This is a little bizarre to say. I’ve not cut down on tools, nor have I bought new software. My workflows — whilst somewhat under-optimised (can they ever be truly ‘perfectly optimised’?) — are still mostly the same.
This requires you to spend a lot of time on CT (Crypto Twitter), which is a cesspit of scammers and emotionally compromised, slightly mentally unstable individuals.
A key insight from this for me was understanding why outcome orientation is better than strong filters – a particularly useful one being it enables the consumption of opposing viewpoints that would have otherwise been filtered out, in turn creating an echo chamber that is counterproductive to developing dialectical views.
I am curious if the Outcome Orientation practice, over time, helps to refine and clean unconscious thought patterns. In other words, the source of our original thoughts becomes better trained for usefulness, causing certain thoughts or thought patterns that are not outcome oriented to atrophy. Potentially a similar mechanism in play as in Waitzkin’s MIQ exercise in channeling the unconscious mind.
I haven’t really found the need to do this, because it turns out that constant practice of outcome orientation immediately surfaces the next question: “which is currently the more important outcome to pursue?”
It forces you to continually balance desired outcomes against each other. Of course you may have a problem developing a healthy ordered list of priorities (for me the problem is always “should I do entertainment or should I work on / make progress towards outcome X?”) but at least it forces me to reckon with this tradeoff explicitly, whereas before I would be doomscrolling Twitter because I wanted a break, without full consideration of whether this was the best entertainment option available to me.
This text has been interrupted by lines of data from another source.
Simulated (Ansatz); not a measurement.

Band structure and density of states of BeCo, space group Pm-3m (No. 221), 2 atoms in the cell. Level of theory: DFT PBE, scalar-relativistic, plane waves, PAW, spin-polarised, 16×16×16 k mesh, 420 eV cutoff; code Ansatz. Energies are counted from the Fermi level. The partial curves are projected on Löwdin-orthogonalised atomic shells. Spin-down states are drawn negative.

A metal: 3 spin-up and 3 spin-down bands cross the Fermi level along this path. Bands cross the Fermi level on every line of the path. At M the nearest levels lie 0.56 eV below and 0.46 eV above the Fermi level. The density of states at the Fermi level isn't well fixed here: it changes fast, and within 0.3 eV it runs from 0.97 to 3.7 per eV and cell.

The ‘full list of interests’ thing I tend to do very irregularly. But … thinking back to the past 7 months of practice, one good thing about Outcome Orientation is that when I do list out my interests, usually at the start of the year, it becomes a really easy exercise to stack rank … and in some cases explicitly deprioritise.
I’ve found myself slowly disengaging from useless “stalk some person out of envy” type of behaviours — which I am ok admitting to doing. Mostly because Outcome Orientation forces me to face myself: “why am I doing this?” I ask, and then I don’t like the answer: “because I want schadenfreude”. So now I still do it, usually when I’m tired and cognitively compromised, but I do it less, and it’ll taper off to zero over time.
There’s a similar practice I do that’s kind of like an inverse of this. When I start having bad/unpleasant/stressful feelings, i ask the question: “why am I feeling this way now.”
It’s hard to articulate the benefits of this. In a similar way to the "What is the outcome I am trying to achieve here?” question, I find it helps keep proper focus when feelings start taking you on unproductive paths.
For example: someone is criticizing your idea or opinion and you feel self-defensive, perhaps a little angry; are those feeling because it challenges your ego? or the idea that you are “correct” on the topic, or smart? Maybe deep-down you know some of the criticism is true and you’re not ready to face it yet.
The immediate reaction to the feeling tends to lead to escalation and a worser place before the situation resolves, if it resolves at all. But by pausing and understanding the “Why” you’re feeling that way, it’s easier to engage in productive conversation and criticism.
Or let’s I’m feeling really anxious in the morning; is it because something happened that still remains open and unresolved? Or is there something in the near future that I know has the potential to be really stressful? Or maybe I just didn’t get enough sleep the night before (this is culprit more often than you’d expect).
I think everyone does some version of this, but on the other hand I think having a proper pause and digging deeper than the initial reactions and thoughts takes a bit more conscious effort.
Reading Outcome Orientation immediately brought to mind the Jobs-to-Be-Done (JTBD) framework, particularly the job story format. For those unfamiliar, JTBD helps separate context from form—a concept borrowed from Christopher Alexander’s idea of form-context fit. In Alexander’s world, “form” might refer to how a building responds to its environment. For PMs and designers, it’s how software interfaces adapt to user needs. In the context of Cedric’s article, “form” is how we respond to the situations life presents.
Outcome orientation, to me, feels like the act of prioritizing and separating between emergent and long-running job stories for your own life. It helps identify the most important jobs you’re trying to get done, clarifying which deserve your focus. Life constantly presents us with new situations that motivate action in pursuit of certain outcomes.
If we’re not careful, we can fall into the trap of impulsive job stories. Take this one, for example, written in the form of a Job Story:
When I’m bored, and have some time to read, and I pride myself as someone who keeps up with the latest AI trends,
I want to learn about how people are using AI,
So that I can feel like I’ve learned something new.
The natural response? Consuming AI-related content, whether it’s actually useful or not. But not just reading content, you can go to conferences, talking to people, watching videos. All of those are valid responses if we decide to prioritize the above job story.
Outcome orientation challenges us to pause and ask: Is this job story truly worth prioritizing? It’s less about reducing information intake and more about filtering it through the lens of what actually moves the needle for us. It’s a way to frame and prioritize your own JTBDs.